Eliminating Duplicates

Multiplicity

Yesterday I ran into a programming problem and I didn’t like any of the solutions I came up with. I went to bed kind of grouchy about it.

Here’s the problem: Given a huge number of strings, return an array that has each string appear just once. Eliminate all duplicates.

This is a common enough problem in programming that there exists a large body of literature about it.

The solutions I found, though, were pretty ugly. They either involved nested loops and a lot of comparisons, or brain-busting regular expressions.

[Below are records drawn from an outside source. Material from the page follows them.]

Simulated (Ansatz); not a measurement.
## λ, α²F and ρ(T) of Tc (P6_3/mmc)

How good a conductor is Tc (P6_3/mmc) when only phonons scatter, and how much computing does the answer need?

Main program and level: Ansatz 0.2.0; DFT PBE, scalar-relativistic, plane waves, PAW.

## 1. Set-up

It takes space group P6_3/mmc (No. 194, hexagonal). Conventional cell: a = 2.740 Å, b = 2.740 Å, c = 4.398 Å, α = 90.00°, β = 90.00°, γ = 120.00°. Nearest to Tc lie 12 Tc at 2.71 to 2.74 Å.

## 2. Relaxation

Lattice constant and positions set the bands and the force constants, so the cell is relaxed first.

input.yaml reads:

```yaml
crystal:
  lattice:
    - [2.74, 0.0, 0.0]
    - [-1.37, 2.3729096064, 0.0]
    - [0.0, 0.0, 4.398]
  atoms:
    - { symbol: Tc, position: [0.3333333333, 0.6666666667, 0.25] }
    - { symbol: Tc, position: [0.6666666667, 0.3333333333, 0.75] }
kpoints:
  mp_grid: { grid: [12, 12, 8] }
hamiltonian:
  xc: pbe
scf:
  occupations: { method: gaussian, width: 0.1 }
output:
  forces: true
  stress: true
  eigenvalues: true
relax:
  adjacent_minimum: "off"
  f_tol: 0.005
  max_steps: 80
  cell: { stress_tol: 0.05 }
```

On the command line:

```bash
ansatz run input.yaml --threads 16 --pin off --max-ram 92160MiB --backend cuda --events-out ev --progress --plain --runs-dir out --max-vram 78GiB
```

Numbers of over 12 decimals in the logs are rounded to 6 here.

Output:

Now, I’m always willing to look at the regular expression solution to a problem, but for me a RegEx solution is a lot of work. It’s like trying to dredge up my high school Latin. You know the joke–there are 10 kinds of programmers, those who understand Regular Expressions, and those who don’t.

I wanted small, simple code. I couldn’t find anything that really felt right.

Going with the Flow

What kept bugging me? In the back of my head, I kept thinking that all these solutions are coming from other languages. They’re not taking advantage of JavaScript.

Isn’t there something in JavaScript that naturally removes duplicates? And finally, it hit me: object keys.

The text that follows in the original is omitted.